Executed in 1908, Fillettes devant la vague plunges the viewer into the world of Léon Spilliaert. A remarkable artist who forged his own unique path against the backdrop of Symbolism and the growing interest in Expressionism that took such hold of the avant garde in his native Belgium, Spilliaert created pictures that are profoundly poetic and atmospheric, and which would come to influence the Surrealism that would later develop there. Fillettes devant la vague is an intensely stylised image: the waves that undulate across the entirety of the picture surface lend the work an abstract quality; this results in a stark contrast between the progression of light and dark waves and the figures of the girls, heightening their sense of frailty. They have been rendered in a bluish tone that expresses their anxiety and discomfort at being perched on their tiny rock, increasingly isolated by the coming tide. That glimmer of colour throws them into dramatic relief against the rigorous palette of the background, the manner of depiction thus perfectly chiming with the subject itself.

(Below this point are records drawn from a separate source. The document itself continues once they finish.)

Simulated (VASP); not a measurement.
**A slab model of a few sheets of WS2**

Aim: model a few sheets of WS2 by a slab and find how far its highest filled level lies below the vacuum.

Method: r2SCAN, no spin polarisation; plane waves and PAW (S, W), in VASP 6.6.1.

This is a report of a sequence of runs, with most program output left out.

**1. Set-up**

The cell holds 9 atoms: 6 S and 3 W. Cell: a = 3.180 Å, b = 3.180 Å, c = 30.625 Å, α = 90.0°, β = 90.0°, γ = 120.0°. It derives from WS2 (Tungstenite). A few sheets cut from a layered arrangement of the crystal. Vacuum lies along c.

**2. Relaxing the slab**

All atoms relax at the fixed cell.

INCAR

Spilliaert's pictures were anchored in the real world, rather than the fantasy-Symbolism that flavoured the works of, say, Fernand Khnopff or Alfred Kubin, two artists to whom his oeuvre has sometimes been related. Yet Spilliaert used reality as a springboard for his mysterious, mystical investigations of the human condition. Here, the girls cling to one another for solace and support, surrounded as they are by the vastness of the sea; faced with the hostile elements, these fragile figures echo the famous paintings of Caspar David Friedrich. But the wonder that Spilliaert taps into is distinctly his own. This is at the core of the description given by the author François Jollivet-Castelot, who met Spilliaert the year after Fillettes devant la vague was made:

'In the presence of Spilliaert's magnificent works there is always a sensation of greatness, of profound thought. His art communicates, above all, the vertigo of the infinite. When he paints a seascape, it is as if, there in front of you, is the endless ocean with its mysterious waves, the monotonous beach and a sky which becomes one with the sea in the distance... Spilliaert's style remains untiringly grand, beautiful, simple - as large as nature herself' (Jollivet-Castelot, quoted in F. Edebau, 'Spilliaert: Artist of Ostend', pp. 13-18, 'Léon Spilliaert: Symbol and Expression in 20th Century Belgian Art, exh. cat., Washington, DC, 1980, p. 13).